See here and here for the background, and here for an amicus brief filed on behalf of Equality Texas and a married couple who would be negatively affected by a ruling for the plaintiffs. The Supreme Court is gonna do what the Supreme Court is gonna do, and I’m not in a position to analyze the legal minutiae. What I will emphasize is that not only does this lawsuit go against any common sense idea of fairness – if you’re married, you’re married, and you have the same rights and responsibilities as anyone else who is married; I do know that the underpinning of the Obergefell ruling was a rejection of this argument that same-sex couples are somehow “less than” opposite sex couples – but it’s well against the mainstream of public opinion. Even before Obergefell was handed down, a plurality of Texans supported same sex marriage. I can’t find any more recent results, mostly because it’s not even worth polling on these days. Corporate America has been providing benefits to same-sex couples for years now. This is a settled matter for everyone except pea-brained individuals like Jared Woodfill. I can only hope the Supreme Court is better than this.

Huberty says vouchers are dead this session

Always nice to hear.

The top education policy official in the Texas House said Tuesday that he would not allow the approval of school vouchers this legislative session, a blunt pronouncement that could be fatal to the prospects for legislation that is a priority for many top Republicans in the state.

The official, House Public Education Chairman Dan Huberty, R-Houston, said during a Texas Tribune event here that he and his colleagues in the House already had debated the issue at length and determined that vouchers would reduce school accountability by putting public dollars in private schools that are not subject to the same rules and also would distract from more pressing challenges, such as fixing the school finance system.

Asked whether that meant a high-profile voucher proposal from Lt. Gov. Dan Patrick was “dead, dead, dead,” Huberty said yes. Asked whether there was anything that could change his mind, Huberty said no.

“Why don’t we talk about the real issues?” Huberty said.

Excellent question. You can see the video of this conversation here. Rep. Huberty has been backed by the Texas ParentPAC, which came into existence back in 2005 for the purpose of supporting legislators who support public schools, which among other things means opposing vouchers. Why should we oppose vouchers? Well for one thing, they just don’t work.

Education secretary Betsy DeVos has been a champion of school vouchers for decades, and has claimed students don’t benefit from better funding of public schools. But a new report from the Economic Policy Institute shows that vouchers do not improve student achievement in any meaningful way.

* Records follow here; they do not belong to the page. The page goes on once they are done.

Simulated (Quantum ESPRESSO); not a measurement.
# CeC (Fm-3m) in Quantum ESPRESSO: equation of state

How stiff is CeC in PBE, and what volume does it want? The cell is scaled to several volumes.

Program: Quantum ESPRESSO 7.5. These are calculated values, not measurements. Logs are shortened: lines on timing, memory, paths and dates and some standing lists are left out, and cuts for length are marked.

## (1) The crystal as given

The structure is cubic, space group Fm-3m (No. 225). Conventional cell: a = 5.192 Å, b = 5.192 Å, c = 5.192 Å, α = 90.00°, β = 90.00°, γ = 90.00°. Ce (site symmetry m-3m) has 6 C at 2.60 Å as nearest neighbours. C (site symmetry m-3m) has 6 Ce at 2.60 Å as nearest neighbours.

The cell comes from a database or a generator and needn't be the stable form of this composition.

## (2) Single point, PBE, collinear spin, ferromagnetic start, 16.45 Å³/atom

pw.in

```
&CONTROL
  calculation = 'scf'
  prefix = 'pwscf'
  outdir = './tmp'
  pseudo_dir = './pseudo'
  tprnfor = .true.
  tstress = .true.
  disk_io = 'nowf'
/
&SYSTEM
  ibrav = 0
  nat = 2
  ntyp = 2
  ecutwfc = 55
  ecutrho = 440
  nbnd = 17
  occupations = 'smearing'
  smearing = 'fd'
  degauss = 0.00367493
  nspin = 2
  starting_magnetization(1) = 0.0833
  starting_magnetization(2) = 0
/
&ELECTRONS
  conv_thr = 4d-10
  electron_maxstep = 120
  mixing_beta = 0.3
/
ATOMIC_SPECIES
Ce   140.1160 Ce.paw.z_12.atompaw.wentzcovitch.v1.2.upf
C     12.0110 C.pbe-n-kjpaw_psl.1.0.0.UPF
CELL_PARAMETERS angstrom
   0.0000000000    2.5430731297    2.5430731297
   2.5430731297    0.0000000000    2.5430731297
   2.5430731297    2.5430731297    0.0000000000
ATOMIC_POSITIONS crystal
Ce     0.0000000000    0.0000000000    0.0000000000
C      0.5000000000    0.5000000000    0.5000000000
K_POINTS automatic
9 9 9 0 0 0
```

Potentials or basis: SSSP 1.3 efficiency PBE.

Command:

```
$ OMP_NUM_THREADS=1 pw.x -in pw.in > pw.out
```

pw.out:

A significant body of research on vouchers over the past 15 years has found that there is not enough evidence to support the claim that vouchers significantly improve student achievement, wrote Martin Carnoy, Vida Jacks Professor of Education and Economics at Stanford University. In some cases, vouchers exacerbate issues that hurt students’ quality of education, such as racial and economic school segregation and a flow of inexperienced young teachers into schools.

Research on voucher experiments in New York City, Dayton, Ohio, and Washington, D.C. showed that there were no significant improvements for students, especially for students Republicans argue will benefit from them the most: students of color.

The Opportunity Scholarship Program in Washington, D.C., which is directly funded by Congress, showed no significant reading or math gains for students who used vouchers and scholarships compared to students who did not. Still, the Trump administration may move to expand the program, The Washington Post reported.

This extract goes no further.